Friday, March 17, 2017

Q&A with Tim Pears

Tim Pears, photo by Rory Carnegie
Tim Pears is the author of the new novel The Horseman, the first in a trilogy set in World War I-era England. His other books include In the Place of Fallen Leaves and In a Land of Plenty. He lives in Oxford, England.

Q: How did you come up with the idea for The Horseman and for your main character, Leo?

A: Our grandfather was a young gunnery officer in the Battle of Jutland, the greatest naval battle in history, in 1916. That was the seed, though his experience as such won’t feature in the trilogy.

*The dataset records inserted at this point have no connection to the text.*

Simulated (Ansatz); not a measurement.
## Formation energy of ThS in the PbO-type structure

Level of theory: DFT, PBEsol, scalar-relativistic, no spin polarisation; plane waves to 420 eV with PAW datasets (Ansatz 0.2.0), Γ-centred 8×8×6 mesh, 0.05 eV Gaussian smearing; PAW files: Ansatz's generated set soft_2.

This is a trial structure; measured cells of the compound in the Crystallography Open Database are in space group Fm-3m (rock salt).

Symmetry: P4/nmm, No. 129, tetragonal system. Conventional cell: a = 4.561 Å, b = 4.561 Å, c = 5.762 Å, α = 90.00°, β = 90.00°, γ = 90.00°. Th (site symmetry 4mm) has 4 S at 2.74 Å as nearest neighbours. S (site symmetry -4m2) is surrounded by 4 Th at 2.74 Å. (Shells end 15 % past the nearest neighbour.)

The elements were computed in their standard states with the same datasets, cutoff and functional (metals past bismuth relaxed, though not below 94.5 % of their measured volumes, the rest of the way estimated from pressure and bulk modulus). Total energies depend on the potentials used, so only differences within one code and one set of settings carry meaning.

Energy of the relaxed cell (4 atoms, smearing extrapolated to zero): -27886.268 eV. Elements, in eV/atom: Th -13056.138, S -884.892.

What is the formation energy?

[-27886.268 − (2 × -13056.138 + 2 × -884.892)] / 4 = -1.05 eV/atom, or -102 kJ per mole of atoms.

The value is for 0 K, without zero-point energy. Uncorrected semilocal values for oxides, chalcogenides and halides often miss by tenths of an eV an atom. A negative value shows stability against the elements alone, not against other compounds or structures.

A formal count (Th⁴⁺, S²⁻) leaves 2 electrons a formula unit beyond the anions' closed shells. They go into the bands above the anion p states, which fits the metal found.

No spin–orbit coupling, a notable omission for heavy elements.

Jutland itself comes in Book Three. Leo will be a Boy Seaman on one of the British ships. Gradually I worked backwards from there, and The Horseman is Leo’s childhood.

Q: What type of research did you do to recreate the part of England where the book is set in 1911?

A: I visited museums, walked in the landscape, spoke to people and watched horses. But most significantly I came across memoirs written by old men and women of their rural childhoods in the early years of the 20th century. The life they described was so interesting, I knew this was the childhood milieu of the story’s characters.

Q: Did you plan all three books in the trilogy out before you started writing the first one, or have you ended up making changes in what you thought would happen?

A: I planned all three, but made innumerable changes. Minor details in Book One provided answers to unexpected questions in Book Two; a character glanced in passing returned in Book Three. This was an entirely new phenomenon for me as a writer, and rather wonderful.

Q: What does the book say about the English class structure before World War I?

A: I had nothing new to say about class. Of course it was rigid in 1912, particularly out in the country. Class is both economic and social. I had to keep my own socialist impulses and beliefs away from the characters and let them be themselves as individuals rather than ciphers.

The two main characters will transcend their class restrictions – it’s a love story. Social divisions can be overcome with personal courage. Economic divisions are different, a matter of power, and remain almost as strong today as they did then.

Q: What are you working on now?

A: Book Three in the trilogy. I’m describing a remarkable incident after the end of World War One when the German admiral commanding the fleet of surrendered warships in Scapa Flow in the Orkneys, north of Scotland, secretly ordered them scuttled. Before the British navy could do anything about it, almost all were lost beneath the ocean.

I’ve just come across interviews with old people who that day in June 1919 were children taken around the Flow on an excursion to look at the huge German ships, which they suddenly realized were sinking all around them, in dramatic, noisy, bubbling convulsions. What a perspective!

Q: Anything else we should know?

A: The Horseman is being compared to Thomas Hardy’s novels, which is an enormous compliment, but actually the three novelists who have directly inspired me in writing this trilogy are all American, and are never mentioned. So I’d better not mention them myself.